LENDING BUSINESS CASE STUDY

Sameer Maurya
14 min readJan 21, 2022

So here is one very interesting case study I found and thought of doing an extensive EDA.

The business case problem is as follows:-

You work at a consumer finance company that specializes in lending various types of loans to urban customers. When the company receives a loan application, the company has to decide for loan approval based on the applicant’s profile.

Two types of risks are associated with the bank’s decision:

  1. If the applicant is likely to repay the loan, then not approving the loan results in a loss of business to the company.
  2. If the applicant is not likely to repay the loan, i.e he/she is likely to default on the payment, then approving the loan may lead to financial loss for the company.
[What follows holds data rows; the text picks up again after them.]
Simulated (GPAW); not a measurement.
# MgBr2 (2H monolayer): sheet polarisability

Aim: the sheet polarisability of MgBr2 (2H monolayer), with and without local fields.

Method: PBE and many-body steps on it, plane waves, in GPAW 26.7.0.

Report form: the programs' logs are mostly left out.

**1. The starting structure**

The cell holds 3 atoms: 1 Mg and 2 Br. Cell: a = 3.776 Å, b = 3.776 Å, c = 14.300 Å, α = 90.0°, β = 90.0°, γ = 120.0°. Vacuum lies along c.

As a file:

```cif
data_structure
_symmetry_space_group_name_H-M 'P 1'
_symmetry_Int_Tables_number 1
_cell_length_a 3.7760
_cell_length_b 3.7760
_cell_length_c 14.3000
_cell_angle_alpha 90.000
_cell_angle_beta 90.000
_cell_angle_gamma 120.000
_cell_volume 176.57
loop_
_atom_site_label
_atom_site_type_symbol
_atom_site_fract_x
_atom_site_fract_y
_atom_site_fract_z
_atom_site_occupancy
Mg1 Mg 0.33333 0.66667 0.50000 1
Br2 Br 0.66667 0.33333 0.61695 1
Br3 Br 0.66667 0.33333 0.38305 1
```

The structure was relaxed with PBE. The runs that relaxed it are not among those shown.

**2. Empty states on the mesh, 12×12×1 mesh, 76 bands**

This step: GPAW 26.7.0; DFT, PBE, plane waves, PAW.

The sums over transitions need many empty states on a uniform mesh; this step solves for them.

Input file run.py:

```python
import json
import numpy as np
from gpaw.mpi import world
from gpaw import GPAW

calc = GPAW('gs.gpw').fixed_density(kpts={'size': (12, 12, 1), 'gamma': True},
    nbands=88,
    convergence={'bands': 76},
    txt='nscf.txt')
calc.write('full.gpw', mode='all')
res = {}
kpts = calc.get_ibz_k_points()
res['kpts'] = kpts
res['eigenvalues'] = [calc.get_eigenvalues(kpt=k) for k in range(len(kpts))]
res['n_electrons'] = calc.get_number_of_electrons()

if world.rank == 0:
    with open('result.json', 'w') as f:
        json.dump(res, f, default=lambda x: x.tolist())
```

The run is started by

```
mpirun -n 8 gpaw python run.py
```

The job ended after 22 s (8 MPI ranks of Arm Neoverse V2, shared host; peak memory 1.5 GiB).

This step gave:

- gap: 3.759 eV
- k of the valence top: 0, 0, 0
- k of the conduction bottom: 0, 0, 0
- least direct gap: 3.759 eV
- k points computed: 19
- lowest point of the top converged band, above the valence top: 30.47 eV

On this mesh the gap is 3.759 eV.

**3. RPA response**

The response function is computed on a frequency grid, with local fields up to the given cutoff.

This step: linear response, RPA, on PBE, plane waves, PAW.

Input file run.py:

When a person applies for a loan, there are two types of decisions that could be taken by the company:

Loan accepted: If the company approves the loan, there are 3 possible scenarios described below:

Fully paid: Applicant has fully paid the loan (the principal and the interest rate)

Current: Applicant is in the process of paying the installments, i.e. the tenure of the loan is not yet completed. These candidates are not labeled as ‘defaulted’.

Charged-off: Applicant has not paid the installments in due time for a long period, i.e. he/she has defaulted on the loan

Loan rejected: The company had rejected the loan (because the candidate does not meet their requirements etc.). Since the loan was rejected, there is no transactional history of those applicants with the company and so this data is not available with the company (and thus in this dataset)

Now, this is like any other lending company, so they want to minimize the loss as stated above.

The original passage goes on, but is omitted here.